When you type in the post there is Similies to the right as you well know. Well there is a hyper-link that says more. Click on that and there is tons more, well over 100.
macsen rufus
12-28-2004, 17:33
I guess I'm prudent in that I never START a war, and I'm doing Turk Late GA right now, so I've gone really slowly on conquest in favour of trade and development. I also try to avoid "game" loopholes that seem unrealistic, so don't do too much mobbing with agents. But bribery is good when you have the cash... I had William Wallace subduing Scotland for the English, once!
Rebels are just asking for it, but allies I respect until they stab me in the back. I keep borders strong, so anyone who goes for me will exhaust themselves on assaults, lose influence, collapse into civil war - THEN I counter attack, and keep some territory for the effort. Most of my disasters, both tactically and strategically, have been due to overstretching my forces or resources, so I try to resist the temptation.
But once the conditions for attack are met, then blitzkrieg and pillage, certainly.
Marquis de Said
12-30-2004, 13:51
I like to play GA, but will also conquer additional land that is strategically/economically feasible, especially if a back-stabbing neighbour attacks me first. I often like to take on little colonies here and there, then lose them when they it gets too difficult to hold onto them.

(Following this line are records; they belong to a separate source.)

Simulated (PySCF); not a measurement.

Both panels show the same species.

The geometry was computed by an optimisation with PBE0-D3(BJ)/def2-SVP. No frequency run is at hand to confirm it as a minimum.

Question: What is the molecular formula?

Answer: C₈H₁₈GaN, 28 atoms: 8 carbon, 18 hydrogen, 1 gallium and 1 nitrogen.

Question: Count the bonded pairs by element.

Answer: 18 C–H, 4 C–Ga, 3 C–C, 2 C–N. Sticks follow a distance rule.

In my current Turkish campaign, I conquered all of the steppes, up to Novgorod and Livonia, then "managed" to lose them all, first to the Horde and later to their successors, the Rebels. Now all the steppe provinces have at least a castle and more developed infrastructure than Spain, Central Europe, Italy or North Africa ~:eek:
As someone already mentioned, little rampages with Muslims are always fun, because you can later follow them up with Jihads.